“The problem was his friend was very wealthy and could afford to lose 50% of a million. For him, it was pretty much all of his money,” Evensky recalls. “But the position of the [brokerage was that] all the managers were good and honest. That’s just what happened—and he picked them. When there’s suitability, that’s not an unreasonable conclusion.”

Had the plaintiff gone to a fiduciary advisor, however, the case could well have gone the other way. From a fiduciary’s viewpoint, the brokerage obviously failed to diversify the client’s portfolio.

Evensky says it’s often that clients expect high performance and the investments fail to deliver. In one case in federal court, he testified on behalf of Northern Trust when the big trust company was sued by a group of physicians.

“The complaint was [that] they failed to take any steps to limit or offset the decline in the value of the plaintiffs’ portfolio,” Evensky says. But when one examined the investment policy that the physicians and their trustees developed with Northern Trust, all the parties agreed to a very heavy equity allocation. “The losses were very consistent with what the market was.”

The SEC is currently reviewing whether mandatory arbitration is appropriate for both RIAs and brokerages under the Dodd-Frank Act. Finra is scrutinizing the arbitration process as well. Rick Berry, a Finra executive vice president who oversees the agency’s securities arbitration, organized the Dispute Resolution Task Force in 2014 to review the process and recommend reforms. The task force consists of 13 members representing industry firms, investors, attorneys and arbitrators. Much of its work reviews the most common complaints from brokerages and consumers.

One of the topics the group addresses is the fitness of contractual clauses that prevent clients from suing their brokers. In the mandatory arbitration clauses, investors and employees waive their Sixth Amendment right to a jury trial. In 2014, 3,822 arbitration cases were filed with Finra by consumers. The vast majority alleged negligence, breach of contract, misrepresentation or unsuitability and breach of fiduciary duty.

Finra believes whether these clauses should be mandatory is an issue for elected officials and political appointees. “Finra doesn’t require anybody to arbitrate. That’s a matter of contract between firms and investors,” Berry says. “It has always been our position that the issue of mandatory arbitration is something better left to Congress and/or the SEC.”
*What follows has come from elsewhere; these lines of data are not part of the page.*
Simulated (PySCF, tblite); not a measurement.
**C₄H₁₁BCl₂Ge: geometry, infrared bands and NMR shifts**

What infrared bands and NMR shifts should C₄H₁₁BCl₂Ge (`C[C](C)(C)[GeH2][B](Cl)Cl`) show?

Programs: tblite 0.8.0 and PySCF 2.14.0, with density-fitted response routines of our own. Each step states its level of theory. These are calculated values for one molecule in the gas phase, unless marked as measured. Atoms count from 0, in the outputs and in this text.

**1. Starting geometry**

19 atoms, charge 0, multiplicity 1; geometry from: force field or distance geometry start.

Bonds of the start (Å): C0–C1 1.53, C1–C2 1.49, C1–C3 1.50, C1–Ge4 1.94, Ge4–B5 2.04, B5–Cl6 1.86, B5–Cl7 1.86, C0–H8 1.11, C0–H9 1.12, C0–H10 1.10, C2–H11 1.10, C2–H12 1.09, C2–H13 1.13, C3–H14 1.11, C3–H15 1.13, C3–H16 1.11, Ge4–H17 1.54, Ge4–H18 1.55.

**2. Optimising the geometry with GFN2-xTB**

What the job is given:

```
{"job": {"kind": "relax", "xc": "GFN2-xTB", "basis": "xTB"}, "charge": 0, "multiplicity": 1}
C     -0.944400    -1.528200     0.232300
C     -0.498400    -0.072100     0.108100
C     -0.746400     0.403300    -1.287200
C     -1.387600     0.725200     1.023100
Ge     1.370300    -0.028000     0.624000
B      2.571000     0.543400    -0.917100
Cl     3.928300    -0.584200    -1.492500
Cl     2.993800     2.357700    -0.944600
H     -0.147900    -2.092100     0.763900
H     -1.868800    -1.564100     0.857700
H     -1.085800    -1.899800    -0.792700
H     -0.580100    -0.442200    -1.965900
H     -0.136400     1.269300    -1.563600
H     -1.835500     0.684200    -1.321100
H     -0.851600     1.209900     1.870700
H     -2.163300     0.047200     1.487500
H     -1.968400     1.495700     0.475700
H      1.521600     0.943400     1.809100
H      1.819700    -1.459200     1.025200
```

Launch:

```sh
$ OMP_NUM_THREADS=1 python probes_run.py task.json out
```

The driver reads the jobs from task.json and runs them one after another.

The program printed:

Finra rules already mandate that brokerages be bound to arbitration if the client requests it, so a mandatory arbitration clause turns that requirement into a two-way street. (RIAs are not forced into arbitration in customer disputes unless they have dual registration with the SEC and Finra.)

By mandating arbitration, brokerages are ironically allowing investors to bring cases that would not otherwise be heard. In a sense, brokerages are supporting and mandating a process that ensures they are held accountable for the professional standards they have created for themselves, says Jeremy Hyndman, principal at Los Angeles-based Investor Defense Law.

“As much as brokerages complain about the process, they still like mandatory arbitration clauses,” Hyndman says. “It’s disingenuous for them to complain since they are the ones requiring us to be there. It ends up saving them money, too.”

There can be advantages for consumers who go to court instead. Frequently, a jury’s decision produces a binary, winner-take-all outcome, while arbitrators are prone to “split the baby,” in legal parlance. Also, juries can be swayed by factors that arbitrators would dismiss. For instance, a jury might be more likely to find for a local plaintiff against a big money center bank.

Evensky testified on behalf of an out-of-town bank that was being sued by a senior executive of a public company who failed to diversify out of his company stock. “They told him he had significant unsystematic risk, and he should liquidate,” Evensky recalls. “He kept saying no, I’m going to wait until [the stock] gets back to a certain price. It wasn’t a poor, little, naïve guy.”

Yet in the end, the plaintiff prevailed. “I don’t know how they came up with their decision,” Evensky says. “All I could conclude was that it was someone local versus a big out-of-town bank. It made no sense to me whatsoever.”